OpenTelemetry is a fantastic approach to observability, providing additional insight into your applications. While generating spans within a single application is straightforward, it gets more challenging once you add more applications and services, jettisoning you into the realm of distributed tracing.
Distributed tracing includes use cases such as tracking an HTTP request from a client to a server. OpenTelemetry provides tools and techniques to build trace graphs spanning across several systems. While it’s a great solution for applications, this approach can also work well for services like Apache Kafka®.
In this blog post, I’ll explore how to "trace through" a Kafka cluster with your Rust application by leveraging standard OpenTelemetry tools.
The Scenario
In our hypothetical scenario, we have a producer, which is sending messages to a Kafka cluster, with a consumer on the other end. Both applications are instrumented with OpenTelemetry, although spans are shown separately in a backend, such as Jaeger. With OpenTelemetry instrumentation in place, we already have great insight into production behavior. But we lack context for transactions that include Apache Kafka.
The goal is to use OpenTelemetry to connect these disparate spans so we can see a trace graph in Jaeger.
How Do We "Connect" Spans?
Connecting OpenTelemetry spans is a common use case. It is so common, in fact, that OpenTelemetry comes with built-in mechanisms to help us implement distributed tracing.
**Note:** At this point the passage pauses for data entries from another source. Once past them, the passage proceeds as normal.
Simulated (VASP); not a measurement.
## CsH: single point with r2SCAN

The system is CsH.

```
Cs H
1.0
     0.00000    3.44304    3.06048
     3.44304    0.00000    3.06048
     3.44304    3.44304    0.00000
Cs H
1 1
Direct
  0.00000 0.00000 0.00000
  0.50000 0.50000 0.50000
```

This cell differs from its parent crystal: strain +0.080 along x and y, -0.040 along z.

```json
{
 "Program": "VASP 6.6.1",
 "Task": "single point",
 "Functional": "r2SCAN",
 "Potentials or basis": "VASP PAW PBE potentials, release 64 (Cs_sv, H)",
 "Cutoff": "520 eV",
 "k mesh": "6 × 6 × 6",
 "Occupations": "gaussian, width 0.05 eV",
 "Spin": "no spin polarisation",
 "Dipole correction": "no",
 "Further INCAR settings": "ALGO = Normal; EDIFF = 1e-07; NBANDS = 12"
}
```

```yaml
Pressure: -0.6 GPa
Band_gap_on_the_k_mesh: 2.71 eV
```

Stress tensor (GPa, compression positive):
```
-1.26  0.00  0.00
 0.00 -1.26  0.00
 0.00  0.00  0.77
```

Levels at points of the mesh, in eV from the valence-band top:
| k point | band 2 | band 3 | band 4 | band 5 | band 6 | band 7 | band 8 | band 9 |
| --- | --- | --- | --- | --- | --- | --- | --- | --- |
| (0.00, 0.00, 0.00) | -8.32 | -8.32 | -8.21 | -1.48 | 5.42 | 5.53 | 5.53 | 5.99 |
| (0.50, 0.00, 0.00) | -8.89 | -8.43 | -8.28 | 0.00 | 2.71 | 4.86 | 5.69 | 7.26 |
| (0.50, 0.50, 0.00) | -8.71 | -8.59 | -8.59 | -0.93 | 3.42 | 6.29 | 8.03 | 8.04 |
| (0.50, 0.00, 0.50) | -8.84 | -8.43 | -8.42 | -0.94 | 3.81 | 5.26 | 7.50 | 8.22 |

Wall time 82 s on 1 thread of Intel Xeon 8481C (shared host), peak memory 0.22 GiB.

Trace context propagation in a HTTP client/server architecture
A common scenario in distributed tracing is connecting HTTP client and server spans. In fact, this scenario offers many similarities to what we want to achieve with Kafka. The objective is clear: When we look at a trace in Jaeger, we want to see the full transaction: the span from the HTTP client sending the HTTP request and the server span handling the request.
Here’s a real-world use case: an e-commerce application consisting of various microservices. The user adds items to the shopping cart and is ready to check out. The checkout process requires several services to work together (payment, shopping cart, shipping, and so on). All services involved emit OpenTelemetry spans. These spans only provide value if we can see the full transaction (as in, "service A called B called C") to detect irregularities.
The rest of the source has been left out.